Agency: Bartle Bogle Hegarty
By Vanessa Doyle, campaignlive.co.uk, Thursday, 12 January 2012 08:00AM
With 2011 now behind us, the magazine industry can be relieved it survived relatively unscathed. Yes, there have been job losses and restructuring, but there have been very few mainstream closures and some titles are going great. However, there is a definite feeling that the sector is at a fork in the road. The BBC magazines are in new hands, Future has lost its high-profile figurehead in Stevie Spring, apps are springing up left, right and centre, and new names (or rather old names, in Mark Frith) are being brought in to shake things up.
What happens in 2012 will depend on whether the industry manages to ride the waves caused by these changes and then makes some good decisions about the crucial issues it faces in the immediate future.
The past couple of years have seen a real step change in the way the public receive magazines and what they want from publications. There is less of a demand for Heat-style celebrity gossip by women and men no longer want the salacious, tits-and-bums content of the 90s and early 00s. As a result, last year saw men's magazines in serious decline. The likes of Nuts and Zoo continue to struggle, while traditionally more upmarket titles such as Esquire are becoming more mainstream in search of new readers, mainly by sticking a lot more flesh on the cover. It's something of a surprise that we got to the end of 2011 without many casualties in the magazine market and I can't believe there won't be more closures in 2012; there are certainly some very hard times ahead.

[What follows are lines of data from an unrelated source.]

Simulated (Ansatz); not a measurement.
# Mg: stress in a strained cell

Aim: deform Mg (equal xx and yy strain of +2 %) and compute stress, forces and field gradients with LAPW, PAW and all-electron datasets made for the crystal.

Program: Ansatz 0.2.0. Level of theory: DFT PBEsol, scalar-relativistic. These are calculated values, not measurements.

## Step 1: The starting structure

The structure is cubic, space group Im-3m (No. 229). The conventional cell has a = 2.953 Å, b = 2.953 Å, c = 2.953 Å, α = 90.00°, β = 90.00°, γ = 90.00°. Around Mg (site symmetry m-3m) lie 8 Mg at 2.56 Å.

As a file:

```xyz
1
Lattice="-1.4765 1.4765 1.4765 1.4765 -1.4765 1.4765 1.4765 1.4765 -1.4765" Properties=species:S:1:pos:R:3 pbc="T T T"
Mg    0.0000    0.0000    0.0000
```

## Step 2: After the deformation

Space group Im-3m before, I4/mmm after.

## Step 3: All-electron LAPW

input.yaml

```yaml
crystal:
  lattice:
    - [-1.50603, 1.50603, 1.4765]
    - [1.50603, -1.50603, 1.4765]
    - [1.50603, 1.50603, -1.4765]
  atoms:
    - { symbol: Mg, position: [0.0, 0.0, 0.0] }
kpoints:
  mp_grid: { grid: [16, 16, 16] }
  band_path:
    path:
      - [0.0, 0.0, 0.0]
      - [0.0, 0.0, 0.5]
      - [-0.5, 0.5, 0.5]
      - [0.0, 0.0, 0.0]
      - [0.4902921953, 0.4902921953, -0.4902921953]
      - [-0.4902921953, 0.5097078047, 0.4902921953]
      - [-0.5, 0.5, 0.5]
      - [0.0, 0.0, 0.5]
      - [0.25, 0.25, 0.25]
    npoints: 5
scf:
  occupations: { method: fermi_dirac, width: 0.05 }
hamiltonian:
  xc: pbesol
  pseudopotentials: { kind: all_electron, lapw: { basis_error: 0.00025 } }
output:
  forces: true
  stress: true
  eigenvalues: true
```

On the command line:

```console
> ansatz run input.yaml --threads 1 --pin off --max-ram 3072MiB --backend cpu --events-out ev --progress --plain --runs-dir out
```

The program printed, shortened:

The strong and buoyant frees such as ShortList, Stylist and Sport prove people still love magazines and that they can reach a new audience - in this case, the younger commuters at whom the titles are aimed. That this crucial audience will still reach for magazine content is hugely important and eschews the naysayers' claims that the press is doomed. Titles still need to fight for their place in people's hearts and hands, via whatever platform they can.
To that end, tablets provide a new approach for magazines to really embrace their brand identity. People don't read magazines online and it's unrealistic to expect people to read them on their mobile phones, as you simply don't have the same experience. But no magazine should be without an app: tablets make great quality editorial content that is interactive, engaging and, just like their old-fashioned printed sister, portable.
Magazine apps must be paid for. The industry wasted the opportunity when it gave away magazine content for free on the web; it can't afford not to monetise it now. To get ownership of strong positioning on, say, the Vogue app, in the way some luxury and prestige clients have first refusal in print, will be imperative to clients as tablet uptake increases.
If magazines are to flourish in 2012, they need to be strong and stand firm by their brands. The public are spending a fortune on monthlies and publishers need to realise people are choosing magazines because of the edited choice that magazine brands stand for: they should live and die by it. It doesn't matter what platform they read it on, they just want a consistent voice. If editorial messages are inconsistent across platforms, people will think it's not for them, lose interest and then you've lost them on any platform. Strong, consistent brands are what people want. In five years, I'm sure there will be a different platform again; but whatever that is, it should be about your brand being there and doing it right.
Instead of being streamlined, editorial teams are key in building brands and need to be supported. While once journalists were employed to write for the magazine and nothing more, today they are writing the print edition, the iPad version, Tweeting, keeping a blog and so on - it's never-ending and inevitably results in a reduction in editorial quality, which risks alienating readers.
What needs to happen is for publishers to do some serious work on their agency marketing, rather than being inward-facing. Cost-saving is a necessary evil across all businesses at the moment, but it is crucial that this is not to the detriment of the overall product representation. There has been a lot of change in the past 12 months, with the likes of Hearst and Hachette merging and IPC having a complete restructure. The trouble now, though, is that there is less investment in the industry's future, evident by the lack of resources available to actually sell the magazines into media agencies.
The new generation of graduates and planners struggle to understand or differentiate between many magazine brands and know what each magazine stands for. Magazine publishers are reducing their staff and running costs, the result of which is fewer magazine brand champions. We need these ambassadors to make us passionate about their magazines and give us a reason to buy space and in turn sell their brands to our clients (especially since the demise of the Professional Publishers Association marketing department), promoting the industry both internally to strategists and to clients. Even though the PPA is now being reformed, we are way off receiving the day-to-day support we need.
Advertising needs to be more accountable and magazines need to stand up against other media and fight for their place on schedules. Magazines aren't dying - on average, 30 million magazines were sold every month in the latter half of 2011. People will always read them, be they on paper, tablet or tomorrow's format, in the same way a child will always pick up a book because it is such an engaging activity. But in 2012, the focus needs to be on getting the voice and the positioning consistent across every platform.
The British public love magazines, and that isn't even close to disappearing. We love them for their fantastic content and the wonderful experience they regularly provide their readers. The industry now needs to be brave during these troubled financial times and embrace essential and urgent change. If it does that this year, it will ultimately emerge stronger and retain its readers' loyalty. Yes, there will be some casualties along the way, but I believe those that survive will make for a stronger UK magazine sector moving forward.
Vanessa Doyle is the press director at Initiative.